Secretive Surveillance Court Skips Talking to Privacy Advocates
Despite the Freedom Act's passage, the FISA Court opted not to consult a privacy panel on its first opportunity to do so.
The secretive court that oversees U.S. spying programs selected to not consult a panel of privacy advocates in its first decision made since the enactment earlier this month of major surveillance reform, according to an opinion declassified Friday.
The Foreign Intelligence Surveillance Court opted to forgo appointing a so-called "amicus" of privacy advocates as it considered whether the USA Freedom Act could reinstate spying provisions of the Patriot Act even though they expired on June 1 amid an impasse in the Senate.
The Court ruled that the Freedom Act's language—which will restore the National Security Agency's bulk collection of U.S. call data for six months before transitioning to a more limited program—could revive those lapsed provisions, but in assessing that narrow legal question, Judge Dennis Saylor concluded that the Court did not first need confer with a privacy panel as proscribed under the reform law.
"The statute provides some limited guidance, in that it clearly contemplates that there will be circumstances where an amicus curiae is unnecessary (that is, 'not appropriate')," Saylor wrote. "At a minimum, it seems likely that those circumstances would include situations where the court concludes that it does not need the assistance or advice of amicus curiae because the legal question is relatively simple, or is capable of only a single reasonable or rational outcome."

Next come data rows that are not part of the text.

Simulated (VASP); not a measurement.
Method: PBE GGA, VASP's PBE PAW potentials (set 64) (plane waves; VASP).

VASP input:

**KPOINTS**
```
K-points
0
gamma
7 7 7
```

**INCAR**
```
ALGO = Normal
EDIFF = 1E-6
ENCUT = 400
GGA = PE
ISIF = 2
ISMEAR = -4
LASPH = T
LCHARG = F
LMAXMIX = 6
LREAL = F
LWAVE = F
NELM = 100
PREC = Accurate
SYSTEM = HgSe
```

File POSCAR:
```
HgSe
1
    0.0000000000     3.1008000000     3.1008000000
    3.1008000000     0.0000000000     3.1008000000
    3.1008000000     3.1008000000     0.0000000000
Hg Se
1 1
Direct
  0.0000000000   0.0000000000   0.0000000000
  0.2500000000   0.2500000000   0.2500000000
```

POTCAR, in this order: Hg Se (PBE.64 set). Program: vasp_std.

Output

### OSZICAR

Saylor reasoned that in decisions where the "outcome is sufficiently clear" and that reasonable jurists would agree, the appointment of privacy panel is not required by the Freedom Act. "This is such an instance," Saylor concluded.
But some privacy advocates were rankled by the Court's reasoning, and suggested Saylor was too relaxed in his discussion regarding when privacy experts should be called on to weigh in on a decision.
"Propriety in the spirit of the USA Freedom Act is when the decision at hand were to have an impact on the rights of individuals, not necessarily when the Court conjectures that a decision is self-evident," said Amie Stepanovich, U.S. policy manager at Access, an international digital-rights organization. "It is the job of the amicus to raise issues that may not be readily apparent on first blush, meaning that what first may appear to be a clear-cut decision actually raises underlying questions. The Court must respect the presumption of the statute in favor of appointing the amicus."
Many civil-liberties organizations that supported the Freedom Act view its creation of a privacy panel as one of the law's strongest and most important provisions. The FISA Court has long been derided as a "rubber-stamp" for government surveillance orders—a criticism that has only grown more pronounced in the two years since the Edward Snowden revelations began.
Friday's declassified opinion did not restore the NSA's controversial phone dragnet, but it set the stage for the Court to do so. The Freedom Act will effectively end the mass-surveillance protocol, first exposed publicly by Snowden, but only after a six-month transition period during which the NSA prepares to switch to a more limited program. Under the new system, the NSA will be able to collect call metadata from phone companies only on an as-needed, generally targeted basis after obtaining approval from the FISA Court.
The decision notes that the Justice Department applied for a new surveillance order on June 11 but "factual details of the applications are classified, and not necessary to resolve the issue addressed in this opinion."